For those who haven’t been following the case, this Jon Cassidy piece from March lays out the issues.
“As a result of all of the heavy rains, and at the request of the LCRA Emergency Management Team and the City of Austin Homeland Security and Emergency Management, the Fire Chief has decided to close Lake Austin, Lady Bird Lake, and the Colorado River downstream of Longhorn Dam. The flooding upstream and the threat of more rain has caused concern and the LCRA has already started releasing water from various dams around the Hill Country. The water will flow downstream of Austin and is not expected to worsen the current flooding situation on the Colorado River downstream of Austin.”
Condolences to any of those who had their Memorial Day lake outing cut short. The lake is projected to be reopened at noon on June 1.
Well, this is interesting: UT and A&M are part of a consortium bidding to help run Sandia nuclear weapons lab:
A consortium that includes the Texas A&M University System and the University of Texas System announced Tuesday that it will compete for the contract to operate one of the nation’s nuclear weapons labs.
The two university systems, along with the University of New Mexico, the Boeing Co. and the Battelle Memorial Institute, will bid to run Sandia National Laboratories, based in Albuquerque, N.M., officials said. Sandia, which is owned by the U.S. Department of Energy, has a $2.9 billion annual budget and is currently operated by a unit of Lockheed Martin Corp.
“This collaboration is a perfect fit, leveraging the research power of stellar universities as well as the expertise of Battelle and Boeing to elevate the already remarkable development coming out of Sandia National Laboratories,” UT System Chancellor Bill McRaven said in a written statement.
The UT System, the A&M System and the University of New Mexico would provide research expertise, workforce training and independent peer review of the work done at Sandia, officials said.
I was previously unaware that UT had missed out on running Los Alamos in 2005…
Time for another Texas vs. California roundup, with the top news being California’s hastening their economic demise with a suicidal minimum wage hike:
California’s drive to hike the minimum wage has little to do with average workers and everything to do with the Golden State’s all-powerful government employee unions.

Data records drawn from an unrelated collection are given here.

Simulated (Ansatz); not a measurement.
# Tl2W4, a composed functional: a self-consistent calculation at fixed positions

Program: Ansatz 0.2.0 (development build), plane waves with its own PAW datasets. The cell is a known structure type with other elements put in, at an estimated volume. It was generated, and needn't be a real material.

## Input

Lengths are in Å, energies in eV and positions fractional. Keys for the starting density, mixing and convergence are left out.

Nationally, the Service Employees International Union (SEIU) is known for representing lower skilled workers. But, of the SEIU’s 2.1 million dues-paying members, half work for the government. In California, that translates to clout with much of the $50 million SEIU spent in the U.S. on political activities and lobbying spent in California. In fact, out of the 12 “yes” votes for the minimum wage bill in the Assembly Committee on Appropriations on March 30, the SEIU had contributed almost $100,000 out of the three-quarters of a million contributed by public employee unions—yielding a far higher return on investment than anything Wall Street could produce.
Unions represent about 59 percent of all government workers in California. Many union contracts are tied to the minimum wage — boost the minimum wage and government union workers reap a huge windfall, courtesy of the overworked California taxpayer.
“California’s taxes and regulations are crushing businesses, and there are more opportunities in Texas for people to start new companies, get good jobs, and create better lives for their families,” said Nathan Nascimento, the director of state initiatives at Freedom Partners. “When tax and regulatory climates are bad, people will move to better economic environments—this phenomenon isn’t a mystery, it’s how marketplaces work. Not only should other state governments take note of this, but so should the federal government.”
According to Tom Gray of the Manhattan Institute, people may be leaving California for the employment opportunities, tax breaks, or less crowded living arrangements that other states offer.
“States with low unemployment rates, such as Texas, are drawing people from California, whose rate is above the national average,” Gray wrote. “Taxation also appears to be a factor, especially as it contributes to the business climate and, in turn, jobs.”
“Most of the destination states favored by Californians have lower taxes,” Gray wrote. “States that have gained the most at California’s expense are rated as having better business climates. The data suggest that may cost drivers—taxes, regulations, the high price of housing and commercial real estate, costly electricity, union power, and high labor costs—are prompting businesses to locate outside California, thus helping to drive the exodus.”